If one considers that old school rappers should retire from the rap game, who is gonna teach the new breeds of emcees?

I am back home and happy: I just acquired my brand new issue of the UK’s best known hip hop mag, The Hip Hop Connection, and started enjoying a few articles, plus two free CDS. That’s something. At least for hip hop lovers like me…however, I came across an article entitled Should old school rappers be forced to retire? that kinda shocked me, or more precisely, some ideas that the article mentioned above conveyed.

It looks like a specific category of persons in the hip hop industry do think that the rap game is only a young man s game.
Little did you know about hip hop if you really think so- that’s my point-and I will give you some valid arguments to feed your reflection on this theme.

If it is totally true that a few old school rappers are incapable of renewing their themes and don t seem to evolve with their time, one should consider that many old school masters are very much needed to perfect the game.
Yes, it is true, Jay-Z’s Kingdom Come is probably one of the most annoying and distasteful album I recently heard. But talking about Jay-Z s recent lack of imagination doesn t allow people to talk about old school rappers as a whole.

Don t misunderstand me: I am not against new talents. As the passionate music journalist I actually am, I am always in search of new talents. I like to discover young, talented emcees in the jungle of the undiscovered. However, I am convinced that, as much talented as emcees from the new generations might be, they need to learn a lot of techniques from their predecessors. As well as old school rappers learnt from The Godfather of Soul, James Brown and from George Clinton, for instance, new school rappers need to learn from the giants in the rap game.

A reader of XXL( shame on him) implied that Nas was a dinosaur and that he should live with it. It was meant: he can fuck off with his old themes and should stop saying that hip hop is dead, because he is not very open minded towards the current evolution of the rap game!

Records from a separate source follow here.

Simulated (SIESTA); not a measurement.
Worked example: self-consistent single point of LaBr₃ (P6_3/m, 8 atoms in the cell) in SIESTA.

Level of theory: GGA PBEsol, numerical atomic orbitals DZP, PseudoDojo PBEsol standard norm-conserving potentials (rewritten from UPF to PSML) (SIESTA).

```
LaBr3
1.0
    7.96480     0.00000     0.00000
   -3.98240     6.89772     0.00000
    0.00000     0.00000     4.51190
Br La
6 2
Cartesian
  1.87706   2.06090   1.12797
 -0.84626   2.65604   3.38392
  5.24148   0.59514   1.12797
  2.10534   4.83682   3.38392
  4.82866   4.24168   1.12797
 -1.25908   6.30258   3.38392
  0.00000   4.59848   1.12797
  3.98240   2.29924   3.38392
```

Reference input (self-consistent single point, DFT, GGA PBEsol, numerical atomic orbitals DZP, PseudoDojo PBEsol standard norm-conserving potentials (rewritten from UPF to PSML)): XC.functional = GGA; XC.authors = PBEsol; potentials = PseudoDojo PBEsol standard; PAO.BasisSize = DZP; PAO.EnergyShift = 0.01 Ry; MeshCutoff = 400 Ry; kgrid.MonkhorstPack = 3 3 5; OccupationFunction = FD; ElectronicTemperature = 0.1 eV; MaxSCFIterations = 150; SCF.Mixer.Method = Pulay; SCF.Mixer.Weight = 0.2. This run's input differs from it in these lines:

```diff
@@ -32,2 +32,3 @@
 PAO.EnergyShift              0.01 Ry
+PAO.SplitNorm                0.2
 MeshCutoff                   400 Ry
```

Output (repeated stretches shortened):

My point is: if you are incapable of valuating geniuses like Nas and respect their criticism of hip hop, I am not sure that you really have the maturity needed to fully get their point and to understand where those people come from. As a consequence, you will probably also lack a clear vision of the current rap game too.

Nas has been acclaimed for his great, researched lyricism. His first album, Illmatic, should be a model of inspiration for any emcee who wants to make some real hip hop. Nasir Jones deserves respect for his amazing skills and for always reminding African Americans of their African roots.
How can you stab an amazing lyricist like Nas when you are so far under his radar? First sit down, listen to his music and learn from him. Then you might be entitled to constructive criticism towards him.

I doubt that the game would be the same without Dr Dre. Are you going to tell Dr Dre that he is too old to rap or to produce any track? Just shut up!

Newcomers might bring loads of creativity and new themes in their music, but I doubt that any of them will ever make the same dope ass beats that are so typical to his music.

Yes, the rap game needs to renew itself with a new breed of inventive and skilled emcees, but it would be nothing without the giants that made the game.

If you don’t pay respect to people like Grandmaster Flash who initiated the very beginnings of hip hop, I am not really sure that you will be capable of appreciating the most contemporary forms of rap music to the fullest.

All those people made the game. They are the pioneers. Don t prompt to put their Cds in the trash, rather learn from their accumulated knowledge and wisdom over the years!